This is part one of an 3 part mini review of the Eken M001 tablet, from a tinkerer’s perspective.
- Part One: Review of the M001 as a tablet.
- Part Two: Teardown & serial console.
- Part Three: The M001 board as an embedded computer for robotics.
(Robotics plan aborted due to poor build quality & insufficient vendor support, see below.)
What is it?
It’s a sub-$100 tablet computer running Android, with a 7 inch touchscreen and 2Gb of onboard storage.
You get what you pay for.
If you want an iPad, but don’t want to spend the cash. Don’t buy this. It’s not in the same league as devices like the iPad
If you want a “tablet device”, just not an iPad because you’re ideologically or tribally opposed to Apple, or you’re sure you need something that the iPad doesn’t do. Don’t buy this either. You’ll be underwhelmed, and eventually it’ll end up gathering dust on a shelf while you look to the next big iPad killer.

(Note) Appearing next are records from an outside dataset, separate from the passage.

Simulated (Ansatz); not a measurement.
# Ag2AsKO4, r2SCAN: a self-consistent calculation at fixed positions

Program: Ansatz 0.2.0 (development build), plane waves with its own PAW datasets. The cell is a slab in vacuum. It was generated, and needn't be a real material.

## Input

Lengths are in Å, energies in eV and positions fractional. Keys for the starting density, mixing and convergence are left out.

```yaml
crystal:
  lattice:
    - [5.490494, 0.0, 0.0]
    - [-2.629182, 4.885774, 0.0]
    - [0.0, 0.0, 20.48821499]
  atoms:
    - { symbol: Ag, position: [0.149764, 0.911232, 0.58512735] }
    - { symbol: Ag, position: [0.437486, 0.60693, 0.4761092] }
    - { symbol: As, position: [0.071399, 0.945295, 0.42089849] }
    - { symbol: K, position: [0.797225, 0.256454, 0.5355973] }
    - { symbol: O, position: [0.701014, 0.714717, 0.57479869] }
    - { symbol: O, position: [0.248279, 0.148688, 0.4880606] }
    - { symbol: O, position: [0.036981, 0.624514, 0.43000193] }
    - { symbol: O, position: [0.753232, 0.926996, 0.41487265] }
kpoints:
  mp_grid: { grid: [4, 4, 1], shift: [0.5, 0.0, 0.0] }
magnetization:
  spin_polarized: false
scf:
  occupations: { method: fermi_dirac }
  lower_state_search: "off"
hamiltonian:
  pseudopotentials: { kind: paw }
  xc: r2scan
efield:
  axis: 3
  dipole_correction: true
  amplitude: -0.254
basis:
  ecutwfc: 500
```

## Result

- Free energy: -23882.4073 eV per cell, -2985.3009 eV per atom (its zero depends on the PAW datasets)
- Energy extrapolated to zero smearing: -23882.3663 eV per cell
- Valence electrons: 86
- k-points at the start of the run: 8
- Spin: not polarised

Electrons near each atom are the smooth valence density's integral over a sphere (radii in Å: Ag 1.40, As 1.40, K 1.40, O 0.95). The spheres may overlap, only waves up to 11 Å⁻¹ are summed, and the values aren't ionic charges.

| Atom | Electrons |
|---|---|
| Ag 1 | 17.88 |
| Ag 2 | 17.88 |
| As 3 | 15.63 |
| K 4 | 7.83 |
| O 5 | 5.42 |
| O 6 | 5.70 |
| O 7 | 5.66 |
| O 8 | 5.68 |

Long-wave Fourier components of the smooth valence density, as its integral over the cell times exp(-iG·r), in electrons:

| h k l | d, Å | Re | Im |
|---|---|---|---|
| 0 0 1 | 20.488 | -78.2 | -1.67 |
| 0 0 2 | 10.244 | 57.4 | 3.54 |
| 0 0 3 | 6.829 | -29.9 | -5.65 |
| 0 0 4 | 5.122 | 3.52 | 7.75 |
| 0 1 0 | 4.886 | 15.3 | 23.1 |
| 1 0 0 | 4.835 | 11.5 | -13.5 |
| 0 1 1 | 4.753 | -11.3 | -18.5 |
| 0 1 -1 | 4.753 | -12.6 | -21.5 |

If you want a digital photo frame, a clumsy furless chumby, a mediocre tethered video player, or an ebook reader that works in the dark for limited periods. This might prove OK for your needs.
If you just want something to tinker with, then this is a good cheap gizmo to tinker with.
Price. $99 including shipping anywhere in the world. ‘Nuff said.
LCD. It’s actually pretty good for a cheap LCD display, especially if you’re in low light.
Performance. Pretty good in general, UI is responsive and snappy. Better than an iPhone 2G, similar to a 3GS. Some performance tasks (like video playback, depending on codec & resolution) are a bit limited by the CPU, though.
Community. A small community is forming around the M001. They have already come up with some software improvements. Unfortunately, they are limited by poor vendor support (see below.)
Touchscreen. It’s resistive, so it’s never going to be much good for finger presses. My unit has major problems with mis-touches (wrong buttons being pressed) and identifying the difference between a tap and a swipe. Using a stylus didn’t really help, either. I think this might be solvable in software though, with better debouncing in the touchscreen driver.
Build quality. It isn’t going to fall apart immediately, but it’s not built to last. In particular, things like the LEDs are just cheap and nasty – one of the 3 indicator LEDs is enough to light up all 3 recesses, and the area around it.
Fake chrome around the LCD. What were they thinking? Looks good in promo shots, means you have a reflection of your face any time you use the device in bright light. Really bad usability choice.
Battery Life. Seems like 2-3 hours is the norm, and the battery runs down at almost the same rate when the device is idle compared to when it is in use. Probably a driver problem, but whether it can/will be fixed is up in the air.
Accelerometer. Way too sensitive, the tablet flips orientation at any chance – including just when laid down on a table. Another driver sensitivity issue, I’m guessing.
Android 1.6. Lack of 3D acceleration, and only 128Mb of RAM, give the general opinion that Android 1.6 will be the last version that runs well on this device. That said, noone has actually run 2.x on it yet.
Bad vendor support. Eken haven’t released any of the GPL sources that they’re required to release. Not only is this in violation of the license, it prevents community members from working together to improve the software and the device performance. If I had to pick one thing that limits the potential for the M001, this would be it.
I think in this market a vendor who really nurtured open source development, and swiftly incorporated improvements back into the official software updates, would find a real competitive advantage – the product would still be cheap, but the software and driver layers would be less buggy and restrictive.
I didn’t buy this as a tablet (I bought it for a robot platform), so maybe I’m not the best person to review it as a tablet. However, I can’t see myself ever reaching for the M001 to perform anything but the simplest of tasks – watching a video I’d already loaded on it, for example.
My prediction is that in 3 months, pending some amazing community software developments, many of the models sold to date will be gathering dust in a corner.